* Musings: Supposed places of safety, guaranteed by parse-partial-sexp are not safe.
@ 2011-12-03 23:23 Alan Mackenzie
2011-12-03 23:40 ` Daniel Colascione
2011-12-04 3:39 ` Stefan Monnier
0 siblings, 2 replies; 16+ messages in thread
From: Alan Mackenzie @ 2011-12-03 23:23 UTC (permalink / raw)
To: emacs-devel
Hi, Emacs.
There's a problem with parse-partial-sexp. If one scans to the middle
of a comment opener /*
^
|
, parse-partial-sexp gives no indication that we might be half inside a
comment. In particular, checking (nth 3 state) and (nth 4 state) is
insufficient to know that one is at a "safe place".
parse-partial-sexp does, however, notify the caller when it is just
after a backquote, a somewhat analogous situation.

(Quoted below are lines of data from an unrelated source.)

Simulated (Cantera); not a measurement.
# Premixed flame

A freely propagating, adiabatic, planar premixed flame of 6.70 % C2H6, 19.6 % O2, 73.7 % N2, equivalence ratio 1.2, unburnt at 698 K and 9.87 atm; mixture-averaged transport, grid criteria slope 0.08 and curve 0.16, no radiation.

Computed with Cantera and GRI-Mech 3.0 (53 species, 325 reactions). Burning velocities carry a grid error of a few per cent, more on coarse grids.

No doubt there is some record of this state hidden away in (nth 9
state).
I think it would be a good idea to provide a function to test for this
"half comment" state, somewhat like `syntax-ppss-toplevel-pos'. This
new defun could be called something like
`syntax-ppss-comment-half-opener' and calling it would return nil
usually, but ?/ in these circumstances.
What do other people think?
--
Alan Mackenzie (Nuremberg, Germany).
^ permalink raw reply [flat|nested] 16+ messages in thread
* Re: Musings: Supposed places of safety, guaranteed by parse-partial-sexp are not safe.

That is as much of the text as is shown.